This post seems to me to be misunderstanding a major piece of Paul's "sluggish updating" post, and clashing with Paul's post in ways that aren't explicit.

The core of Paul's post, as I understood it, is that incentive landscapes often reward people for changing their stated views too gradually in response to new arguments/evidence, and Paul thinks he has often observed this behavioral pattern which he called "sluggish updating." Paul illustrated this incentive landscape through a story involving Alice and Bob, where Bob is thinking through his optimal strategy, since that's a convenient way to describe incentive landscapes. But that kind of intentional strategic thinking isn't how the incentives typically manifest themselves in behavior, in Paul's view (e.g., "I expect this to result in unconscious bias rather than conscious misrepresentation. I suspect this incentive significantly distorts the beliefs of many reasonable people on important questions"). This post by Zvi misunderstands this as Paul describing the processes that go on inside the heads of actual Bobs. This loses track of the important distinction (which is the subject of multiple other LW Review nominees) between the rewards that shape an agent's behavior and the agent's intentions. It also sweeps much of the disagreement between Paul & Zvi's posts under the rug.

A few related ways the views in the two posts clash:

This post by Zvi focuses on dishonesty, while Paul suggests that unconsciously distorted beliefs are the typical case. This could be because Zvi disagrees with Paul and thinks that dishonesty is the typical case. Or it could be that Zvi is using the word "dishonest" broadly - he mostly agrees with Paul about what happens in people's heads, but applies the "dishonesty" frame in places where Paul wouldn't. Or maybe Zvi is just choosing to focus on the dishonest subset of cases. Or some combination of these.

Zvi focuses on cases where Bob is going to the extreme in following these incentives, optimizing heavily for it and propagating it into his thinking. "This is a world where all one cares about is how one is evaluated, and lying and deceiving others is free as long as you’re not caught." "Bob’s optimal strategy is full anti-epistemology." Paul seems especially interested in cases where pretty reasonable people (with some pretty good features in their epistemics, motivations, and incentives) still sometimes succumb to these incentives for sluggishness. Again, it's unclear how much of this is due to Zvi & Paul having different beliefs about the typical case and how much is about choosing to focus on different subsets of cases (or which cases to treats as central for model-building).

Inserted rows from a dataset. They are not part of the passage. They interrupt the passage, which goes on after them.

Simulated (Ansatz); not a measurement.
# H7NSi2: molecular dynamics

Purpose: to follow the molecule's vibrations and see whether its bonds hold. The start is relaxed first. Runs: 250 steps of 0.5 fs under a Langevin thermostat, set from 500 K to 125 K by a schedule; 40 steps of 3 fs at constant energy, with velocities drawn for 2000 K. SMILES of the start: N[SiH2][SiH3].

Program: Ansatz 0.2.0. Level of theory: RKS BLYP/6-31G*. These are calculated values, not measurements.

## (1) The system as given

Paul's post is written from a perspective of 'Good epistemics don't happen by default', where thinking well as an individual involves noticing places where your mental processes haven't been aimed towards accurate beliefs and trying to do better, and social epistemics are an extension of that at the group level. Zvi's post is written from a perspective of 'catching cheaters', where good social epistemics is about noticing ways that people are something-like-lying to you, and trying to stop that from happening.

Zvi treats Bob as an adversary. Paul treats him as a potential ally (or as a state that you or I or anyone could find oneself in), and mentions "gaining awareness" of the sluggishness as one way for an individual to counter it.

Related to all of this, the terminology clashes (as I mentioned in a comment). I'd like to say a simple sentence like "Paul sees [?sluggishness?] as mainly due to [?unconscious processes?], Zvi as mainly due to [?dishonest update reporting?]" but I'm not sure what terms go in the blanks.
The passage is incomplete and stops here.